South Africa’s journalist-turned-politician and Parliament’s longest-serving MP, Dene Smuts has died.
Smuts died on Thursday night at the age of 67. She served in Parliament for 20 years, from 1989 to 2009. Prior to her political career, she was the managing editor of Leadership magazine and the editor of Fair Lady magazine.
Smuts was also the DA’s spokesperson for justice and constitutional development and contributed significantly to the writing of the Bill of Rights and in defining a proper process for judicial appointments.
Dene Smuts’ Political Career
Commenting on the life and times of the deceased, Western Cape Premier, Helen Zille, said Smuts was a very strong woman with strong leadership abilities. She described her as a very good analyst, a true-blue liberal, who played a key role in all negotiations and added that her death is a great loss for the country. Zille also offered her condolences to her family and two children.
Also, the Democratic Alliance (DA) has expressed shock at the sudden demise of Dene Smuts. The party remarked that Smuts “established herself as being unwaveringly committed to the founding principles of the Constitution, and always fought for them in Parliament.”
The party noted that while Smuts served as the DA’s Shadow Minister of Home Affairs, Communications, and later in Justice and Constitutional Development, she distinguished herself.

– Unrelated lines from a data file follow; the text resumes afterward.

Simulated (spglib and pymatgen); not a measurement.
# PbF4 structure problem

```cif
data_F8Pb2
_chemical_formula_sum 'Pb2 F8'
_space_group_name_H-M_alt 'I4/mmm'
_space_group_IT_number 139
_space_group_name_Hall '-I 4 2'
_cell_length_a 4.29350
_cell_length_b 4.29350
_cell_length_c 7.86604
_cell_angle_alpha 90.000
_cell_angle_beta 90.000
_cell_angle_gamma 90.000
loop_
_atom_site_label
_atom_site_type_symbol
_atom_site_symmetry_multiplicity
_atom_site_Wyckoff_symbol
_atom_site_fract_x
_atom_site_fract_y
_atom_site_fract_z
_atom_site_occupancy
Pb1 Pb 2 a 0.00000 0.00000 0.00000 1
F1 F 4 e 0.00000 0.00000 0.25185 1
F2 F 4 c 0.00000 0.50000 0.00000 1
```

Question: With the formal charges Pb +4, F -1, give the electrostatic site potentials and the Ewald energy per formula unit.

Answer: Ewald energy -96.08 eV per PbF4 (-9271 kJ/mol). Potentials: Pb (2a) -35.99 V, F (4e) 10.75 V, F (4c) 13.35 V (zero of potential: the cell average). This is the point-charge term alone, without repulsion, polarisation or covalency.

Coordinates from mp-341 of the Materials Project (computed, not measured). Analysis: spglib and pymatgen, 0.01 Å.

“Whether it was in her work on the Truth and Reconciliation Commission legislation, on a modern communications policy, on working for the independence of the legal profession or in her heroic work on the Protection of State Information Bill, Dene always worked incredibly hard and with total devotion to the Constitution and the principles it enshrines,” it added.
Smut was the first female MP to serve as a whip in Parliament, and served as a mentor to many younger MPs and staff. The DA stated that Smuts never accepted laziness or fuzzy thinking from colleagues, and did not hesitate to scold them if necessary. She was a fearsome debater in caucus and in the House, and many a government Minister withered under her trenchant questioning.
“Dene Smuts will be remembered as a truly great parliamentarian, who stood unswervingly for a cause far bigger than her own personal advancement – an enduring set of principles and beliefs. Her service to a democratic South Africa has been profound, and we mourn her loss. We convey our deepest condolences to her family.”
Speaking also, the Congress of the People (COPE) said Smuts was a great MP who was treated with so much respect. Cope spokesperson Dennis Bloem however asserted that, “She is no longer with us but her contribution to the Bill of Rights will live on.”
Dene Smuts is largely remembered for her words two years ago. In 2014, Smuts wrote,
‘Now it is 13th April and I depart, having completed five Parliaments. The question is not the one people keep asking me – why I am leaving or how I can leave – but how I stayed for nearly a quarter of a century when the work so consumes a person’s life. I have stayed because it has always been possible to get much and sometimes almost all of what I argued, and where all else failed, to effect damage control. It would have been nice to end on achieving my own two Private Member’s Constitutional Amendments on the JSC and the NPA, but the arguments are out and have developed traction.”
Smuts was the daughter of a former judge president of the former Orange Free State, and was born and raised in the Free State. She graduated from Stellenbosch University with a BA honours degree in literature.